On Nov. 9, a team of 11 girls and two chaperones traveled to Garland to compete in the state competition after qualifying by winning best t-shirt design and earning third place in the BEST award division at the ‘hub level.’

At the state competition, the team earned second place for best t-shirt design. The t-shirt included various logic gates that added up to ‘Dallas BEST.’ According to senior Shelby Anderson, a member of the Hockaday JETS team, the logic gates were statements about the team, one of which was “girls NOT boys.” The judges based their scoring on the t-shirt’s adherence to the competition theme, Central Processing Unit manufacturing, creativity and general appearance.

Seniors Shelby Anderson, Elizabeth Krenek and Eliza Cope are the captains of the Hockaday JETS team this year. Underclassmen Gillian Meyer, Annie Lin, Katherine Lake, Charlotte Smith, Kate Clement, Cristina Chavez, Claire Noble and Alexandra Randolph are also members of the team. Underclassmen Violet Li and Lena Peng also traveled with the team to the state competition.

The two chaperones on the trip were Leon de Oliveira, Upper School Physics teacher and one of the team’s sponsors, and Wanda Gass, the team’s mentor from Texas Instruments. The other team sponsor is Science Department Chair Dr. Marshall Bartlett.

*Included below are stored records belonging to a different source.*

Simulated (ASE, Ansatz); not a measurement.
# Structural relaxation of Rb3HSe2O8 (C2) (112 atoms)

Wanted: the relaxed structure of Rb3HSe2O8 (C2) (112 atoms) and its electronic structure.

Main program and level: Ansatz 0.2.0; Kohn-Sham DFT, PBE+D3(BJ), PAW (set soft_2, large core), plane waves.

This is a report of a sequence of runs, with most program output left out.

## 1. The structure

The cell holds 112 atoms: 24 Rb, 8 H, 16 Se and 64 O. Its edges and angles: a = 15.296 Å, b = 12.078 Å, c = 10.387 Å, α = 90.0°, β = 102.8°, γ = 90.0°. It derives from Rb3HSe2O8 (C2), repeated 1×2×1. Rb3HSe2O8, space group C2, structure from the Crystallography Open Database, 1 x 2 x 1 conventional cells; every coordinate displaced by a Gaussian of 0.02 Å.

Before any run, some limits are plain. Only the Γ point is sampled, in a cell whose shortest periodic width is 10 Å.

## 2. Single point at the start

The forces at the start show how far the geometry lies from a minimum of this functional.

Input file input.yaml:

The state competition consisted of two divisions: Robotics and The BEST Award. For the Robotics division, the team designed a robot that would pick up dowels and rotate them to place them in a horizontally oriented PV receptacle. The robot also had an elevator, extendable arm and rotating claw.

The competition, which was focused on building a CPU, consisted of three stages: picking up dowels and placing them in PVC containers to simulate building logic gates, hanging clothing hangers on unstable hooks and assembling a puzzle.

“We chose to focus on the first stage because we thought that it would be better to master one task and be able to perform it consistently than to be able to inconsistently perform all three tasks,” Meyer said.

The team had to develop a feasible strategy that allowed their robot a score a maximum number of points.

In addition to building a robot that could accomplish all three stages, each team was also required to submit a Project Engineering Notebook, which served as a written documentation of the team’s engineering process.

The judges looked at each team’s booth display, interview, oral marketing presentation, Project Engineering Notebook, sportsmanship, spirit and strategy, and design and construction of the robot. They based their scoring on the team’s understanding of the competition theme, its implementation, the documentation of the engineering process and the ability to ‘sell’ the ‘product’ (a.k.a. the robot).

The robots were judged based on an objective scoring rubric that was given to the team at the beginning of the season. Each team competed in six rounds, and in each round, a team was given three minutes to accumulate as many points as possible.

The team began building the robot right after Kick Off Day, the day during which BEST unveiled the playing field and overview of the game and provided the necessary materials to build the robots. The team members spent six weeks between Kick Off Day and the regional competition preparing for the competition.

The team also had the opportunity to improve a few more aspects of the robot, including the speed at which the robot lifted the dowels for three weeks before the regional and state competitions. As a result, the robot scored more dowels, and thus, more points in the game division of the state competition that at the regional competition, according to Anderson.

St. Mark’s School of Texas, Marcus High School, Martins Mill, and various homeschool groups from all over the Texas and New Mexico area also competed at the state competition.

“It was really exciting to see the other robots and their designs. It’s always interesting to see how other people envision a different solution to the same problem,” de Oliveira said.

Overall, the entire team was “very proud” of all the work they had accomplished for the season.

According to Anderson, this was her first time as a member of the team to have been “on top of deadlines” and to have completed the robot early.

“With such a small team, this truly demonstrates the dedication of all the members of the team,” she said.

Currently, because the team cannot begin building a robot for next year’s BEST competition, it is working on assembling the science department’s new 3-D printer, which, according to Anderson, could possibly construct parts of the robot for next year.

The team is also considering participating in a VEX Robotics Competition in the spring and at “different competitions for later in the year that will keep the girls going and learning,” de Oliveira said. If the team does decide to participate in another competition, it will have to build a new robot.

As with the other girls on the team, Anderson said JETS has allowed her to indulge her interest in engineering and building things.

“Joining JETS has allowed me to gain practical experience with real power tools and materials,” Anderson said. “It gave me the opportunity to advance from Lego robots to real robots.”

De Oliveira hopes that through JETS he will continue to pass along his passion for designing and building to the girls and arouse their interest in engineering and tinkering.